In the discussion thread: Cities grow more than suburbs, first time in 100 years [View all]
Response to phantom power (Original post)
Fri Jun 29, 2012, 04:57 PM
happyslug (11,533 posts)
1. Reminds me of the 1970s, the only decade where rural America Population expanded
Do to the high price of food and high price of Gasoline, Suburbia stopped expanding in the 1970s. Suburbia resumed in the 1980s. Rural population decline resumed as did urban population decline.
The real question in the 1970s and today was why the change? One aspect was the completion of the Interstate System, thus permitting people to live in rural areas and drive to the suburbs to work (this lead to a further expansion of suburbia in the 1980s into sections that had been called "Rural" in the 1970s).
Another aspect was much of Rural America had empty out by the 1970s, thus population had "bottomed out". i.e. further population drop required abandonment of rural towns, which require abandonment of government in those places (i.e. close court houses, Sheriff's offices, post offices etc) and no one on the State level wanted that, thus rural population bottomed out.
Starting in the 1980s most suburban growth was via the City, not the inner city and rural areas (More actually, most former rural dwellers moved to the inner cities, then 10-20 years later moved to suburbia but some former rural dwellers moved directly to Suburbia till the 1970s).

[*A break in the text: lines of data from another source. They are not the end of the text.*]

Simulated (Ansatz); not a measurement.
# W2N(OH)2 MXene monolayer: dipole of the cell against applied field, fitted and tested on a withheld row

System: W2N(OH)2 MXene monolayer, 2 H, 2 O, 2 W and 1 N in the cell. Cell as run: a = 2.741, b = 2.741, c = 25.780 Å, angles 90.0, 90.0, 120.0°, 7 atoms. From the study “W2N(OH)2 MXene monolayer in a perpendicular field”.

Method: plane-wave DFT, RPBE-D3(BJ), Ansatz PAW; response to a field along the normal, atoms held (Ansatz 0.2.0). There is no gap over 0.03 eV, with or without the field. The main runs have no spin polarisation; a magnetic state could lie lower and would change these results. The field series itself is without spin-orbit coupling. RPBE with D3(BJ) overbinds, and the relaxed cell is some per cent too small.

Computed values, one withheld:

Thus it seems that by the 1970s rural America had bottomed out in population (Some areas would see further population declines, but no where near the level of decline of the 1930s-1960s). In the 1970s you thus saw people seeing opportunity in rural areas and taking it up. That has continued since the 1970s but since the 1980s rural areas have seen a slight decline in population (Mostly in the grain producing areas of Rural America, as farmers became more and more corporate and mechanized, thus leading to drop in populations in those areas) .
I bring up the 1970s and rural America for it was more a product of Rural American's population bottoming out and people seeing rural america as a place to live well. As I pointed out this reversed in the 1980s, but if we exclude the grain producing areas, it has not. I suspect the same for Urban America, the advantages of living in Urban America are large, most things are within walking or biking distance and during a period of high fuel prices a big factor. Furthermore, a lot of marginal homes of the 1960s, 1970s and 1980s are now finally so worthless as housing, it is worth tearing them down and building new. Prior to about 2000, a lot of housing, near the urban core, had values that exceeded tearing them down. On the down side these same homes were build late 1800s, with plumbing a retrofit (i.e. added LONG after the house was built, as was the electrical system).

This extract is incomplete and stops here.